The Israeli labor market is flexible, Fischer said: While economists tend to frown on trade unions, he thinks the Histadrut labor federation behaved cleverly during the crisis. Also, many workers chose to scale back their working hours by 5% to 6% on average rather than lose their jobs, he said.
He also lavished praise on the banks: As Israelis can't talk about the weather - it never changes - they talk about their overdrafts, he quipped. Yet overdrafts haven't become an economic burden, and Israelis are among the biggest savers in the world - one of the main reasons that Israel weathered the global economic crisis so well, Fischer said. (The interest on overdrafts in Israel is relatively low, he added. ) No Israeli mortgage bank would lend more than 60% to 70% of the price of the property, Fischer told his British audience: You won't find a mortgage worth 105% of the asset value in Israel, as had been extended in the West. Thus, he said, Israel never developed a real-estate bubble.
The enemy is us
Regarding the Bank of Israel's massive intervention in the forex market in the past two years, Fischer admitted that a 10-year rule had been broken. There was no choice: The Bank of Israel could hardly sit by as the shekel shot skyward and exports were threatened. It also gave the central bank an opportunity to increase Israel's foreign currency reserves.
Asked to identify the main cause of the shekel's appreciation, Fischer replied with a quote from the American cartoonist Walt Kelly: "We have met the enemy and he is us." The influx of foreign currency into Israel as the global economic crisis abated didn't originate with speculators, he said, but rather with was Israelis winding down their overseas investments and repatriating their money.
Fischer lauded Israeli high tech, which is responsible for 51% of exports, up from 36% fifteen years ago, and praised Finance Ministry Director General Haim Shani for his plan to protect the sector's competitive edge. Yet Israeli growth can't depend solely on the growth of high tech, Fischer cautioned.
What to do when crisis hits exports? "Israel should do what the Chinese do," while adjusting for Israel's rather smaller size, he said, and encourage domestic demand. He shared his opinions on a wide range of topics with TheMarker, in an interview that was conducted in Hebrew.
If exporters take a hit
You suggest a new paradigm for macroeconomic policy. Since Israel's establishment, economic policy has focused on exports and on foreign currency. You're saying we can think in two directions, export and the domestic market?
Fischer: "Yes. For years we've run a large current account surplus, therefore we can generate growth from domestic demand even when export declines or slows. We can continue growing even when global demand is weak. Of course it is important to improve constantly Israel's competitive edge, but we can also think about domestic demand, for instance the government's plan to develop infrastructure."
Do you say this because you think the global economy may dip into recession again?
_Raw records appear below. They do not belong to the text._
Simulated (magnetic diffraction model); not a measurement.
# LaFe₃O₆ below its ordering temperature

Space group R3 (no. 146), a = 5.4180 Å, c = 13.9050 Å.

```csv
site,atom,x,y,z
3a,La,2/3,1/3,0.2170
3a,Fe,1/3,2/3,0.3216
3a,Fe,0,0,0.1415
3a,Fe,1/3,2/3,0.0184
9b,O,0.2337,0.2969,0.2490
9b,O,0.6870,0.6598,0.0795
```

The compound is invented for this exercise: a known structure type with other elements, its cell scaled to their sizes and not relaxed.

"The situation in Europe is less good than we had hoped. That doesn't mean European economic growth will necessarily be low. The euro's depreciation will help the European economy. Some countries will benefit greatly from it, such as Germany and France. The problem is that Europe as an important target for global exports will weaken, which will hurt global economic growth. Nor is the pace of the U.S. recovery clear."
Government debt in most countries is growing quickly. Are you concerned about a huge sovereign debt crisis?
"No, I don't think that will happen. I can't say that one or two countries won't default by the decade's end, but I don't see a big global sovereign debt crisis."
One or two countries - you mean small ones, not big ones like Britain, where debt has also grown quickly.
"No, I don't mean Britain. The new government understands well what to do, and is acting swiftly."
No, we shouldn't join the euro bloc
You disagree with your colleague, former International Monetary Fund chief economist Kenneth Rogoff, about sovereign debt crisis?
"Rogoff was concerned when macroeconomic policy in many nations was to step on the fiscal gas as hard as possible, increasing deficits. He was right to be concerned then, but now the issue is being addressed. The question is whether all the countries can make the necessary changes, but we see a change in direction."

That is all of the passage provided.